Less than five months later, Townsend is still fresh-faced, but now 16. And as the No. 1 junior girl in the world, she will be the top seed in the French Open junior girls’ draw that starts on Sunday.
Townsend, who became the first American girl to be ranked No. 1 in the world since the ITF went to a combined junior singles and doubles ranking in 2004, vows she’s ready for the challenge on the red clay.
“I set high expectations for myself for each tournament,” said Townsend, who is most familiar with hard courts. “I've always lived by the motto that I'm not going to go to a tournament if I don't feel like I can do well. ... I'm going to do the best that I can. But I feel like I can do well at this tournament.”
So how did Townsend get to be No. 1?
She did it the old-fashioned way: she earned it. Her bragging rights started by winning the Australian Open singles and doubles titles -- she entered the Aussie Open ranked No. 18 and left Down Under ranked No. 2. The last American junior girl to win the singles and doubles titles at the same grand slam was Lindsay Davenport, who accomplished it at the 1992 U.S. Open.
A victory in the 18s girls draw at the Easter Bowl tournament in April delivered Townsend to the top spot in the world.
Townsend plays a throwback brand of tennis, one that finds her frequently coming to the net, which is rarely seen in today’s game. To facilitate that style, Townsend’s been paying closer attention to her fitness and diet, giving up on her former favorites of McDonald’s and cookie dough ice cream. She’s been working with illustrious fitness trainer Pat Etcheberry in Orlando, as well as her main USTA coach, former player Kathy Rinaldi, at the USTA Academy in Boca Raton, Fla., where she’s lived for the past 19 months.
Patrick McEnroe, the general manager for USTA player development, is a fan of Townsend’s. He believes she is a gifted athlete with a natural flair for the game, possesses a fearless approach to opponents and is willing to accept advice from accomplished sources.

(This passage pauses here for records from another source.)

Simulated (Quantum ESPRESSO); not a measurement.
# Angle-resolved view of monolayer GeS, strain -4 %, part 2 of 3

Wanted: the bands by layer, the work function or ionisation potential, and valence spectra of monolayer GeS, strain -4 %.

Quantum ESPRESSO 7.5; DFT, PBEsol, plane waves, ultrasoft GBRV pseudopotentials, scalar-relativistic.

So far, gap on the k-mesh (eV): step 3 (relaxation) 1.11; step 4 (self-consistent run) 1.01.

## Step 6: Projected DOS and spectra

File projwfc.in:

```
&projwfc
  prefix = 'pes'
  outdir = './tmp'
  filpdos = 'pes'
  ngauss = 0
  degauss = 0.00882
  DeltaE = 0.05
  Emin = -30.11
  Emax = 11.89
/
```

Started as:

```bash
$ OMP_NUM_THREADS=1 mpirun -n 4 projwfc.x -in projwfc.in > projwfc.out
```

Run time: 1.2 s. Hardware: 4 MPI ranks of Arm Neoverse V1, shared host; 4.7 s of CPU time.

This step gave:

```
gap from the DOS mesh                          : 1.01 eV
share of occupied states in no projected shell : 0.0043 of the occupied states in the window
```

But McEnroe also points out that the leap from successful junior to world-class pro is never a given. Other factors figure into how a junior’s future in the game play out.
“What's going to determine whether or not she makes it to the top of women's tennis is going to be her desire, her work ethic day in and day out,” McEnroe said. “Once you start to make that transition to the pros, it's inevitable that you're going to suffer some losses, have some bumps and bruises along the way. The players [who] are really focused and determined and can go through that have the best chance of making it all the way to the top.”
The good news for Townsend is she appears to have the maturity, the right type of outgoing personality, the ability to make sacrifices and the ambition to traverse the winding road ahead.
But the daughter of a high school principal -- she attended the Charles R. Drew (Riverdale, Ga.) for a few weeks before deciding to leave home to train with the USTA in Boca Raton -- has no plans of rushing into the pros. Things are going well, and while she’ll continue to mix in lower-level pro events to her schedule, she’ll remain put in junior circles for now.
“I like to keep my options open as of right now,” said Townsend, who went to Spain for a week of intensive red-clay training prior to arriving in Paris. “My goal is to go pro. Until I feel like it's the right time, and I consult with my family and everyone, then I'm just going to stay amateur for now.”
For right now, her primary goal is conquering the red clay at Roland Garros as the No. 1 seed. For those who take the time to check out the next generation of players, Townsend will be the focal point. They’ll be watching -- and critiquing -- how she handles the pressure of being the player everyone in the draw is chasing.
“I started off my year great,” Townsend said. “I feel like I can continue that success.”